The Gods Weep falls into three distinct phases that are almost like separate plays in style and content and do not fit together as comfortably as they should. This might owe something to the severe cuts that were apparently necessary to bring the running time down to a still hefty three hours.

The opening section deploys broken, repetitive Pinteresque language and, while the concept may not be entirely original, it is by far the most effective.

This sees Jeremy Irons playing Colm, a ruthless city executive finally tired of backstabbing and giving up his job at the head of the boardroom table to get his hands dirty on a major project in Belize. Like Lear, he divides his global kingdom but the three portions are uneven since, while rivals Richard and Catherine get 50% each, son Jimmy is effectively disinherited.
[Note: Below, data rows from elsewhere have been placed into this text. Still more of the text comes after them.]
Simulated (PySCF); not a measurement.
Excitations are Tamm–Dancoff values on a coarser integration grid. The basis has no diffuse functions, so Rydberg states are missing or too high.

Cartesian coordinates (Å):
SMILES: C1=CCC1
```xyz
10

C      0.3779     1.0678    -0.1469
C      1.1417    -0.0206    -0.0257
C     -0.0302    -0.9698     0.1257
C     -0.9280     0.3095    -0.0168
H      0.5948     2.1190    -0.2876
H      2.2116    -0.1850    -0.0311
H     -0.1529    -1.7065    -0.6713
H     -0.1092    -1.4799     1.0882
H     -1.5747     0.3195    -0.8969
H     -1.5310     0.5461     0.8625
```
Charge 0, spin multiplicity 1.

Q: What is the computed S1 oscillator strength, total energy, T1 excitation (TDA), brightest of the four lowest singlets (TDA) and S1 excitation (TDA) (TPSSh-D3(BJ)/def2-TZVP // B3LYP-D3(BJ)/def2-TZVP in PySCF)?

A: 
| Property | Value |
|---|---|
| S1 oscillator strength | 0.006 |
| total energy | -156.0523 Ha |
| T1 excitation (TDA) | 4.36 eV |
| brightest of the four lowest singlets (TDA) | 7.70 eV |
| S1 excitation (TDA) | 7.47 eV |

Jonathan Slinger largely reprises his RSC success as Richard III, excelling in evil as a more modern but equally unpleasant scoundrel of the same name on the make. Helen Schlesinger as Catherine may be calmer but is still his match as a schemer and the pair tussle and make diplomatic alliances to oust the old boss. His only supporter, John Stahl's Castile, makes up in volume for his lack of potency.

After a transition that is not fully explained, the second part of the play moves on to a battlefield where forces supporting Catherine, Richard and Colm slug it out for bloody supremacy in a long and tedious war with no obvious purpose. Luke Norris in the part of Jimmy weighs in as well, taking all of his impotent aggression out on the ageing father who has given away his inheritance and at the same time stolen his pride.

In the last hour, war gives way to a quiet and touchingly intimate relationship between Colm, by now verging on madness, and Barbara his daughter in all but blood. In fact, the nursemaid-cum-carer portrayed by Joanna Horton has reason to both love and hate the man who turned up at her door with a broken arm. She is the daughter of a former business rival who, on a whim, Colm chose to destroy.

It takes a long time but eventually the pair become reconciled, more by need than intention, in a series of scenes that are clearly closely based on those between Lear and Cordelia at the end of Shakespeare's version.

Jeremy Irons gets a brief but telling opportunity to demonstrate how he might present Lear's madness, if ever given the opportunity, and in doing so might just tempt a director to cast him in that role.

There are some interesting ideas underlying The Gods Weep but Kelly and his director Maria Aberg seem to have got lost in too many byways and too much text to bring the drama down to a concise and fully coherent play that is able to illuminate either the original or speak to our own turbulent times.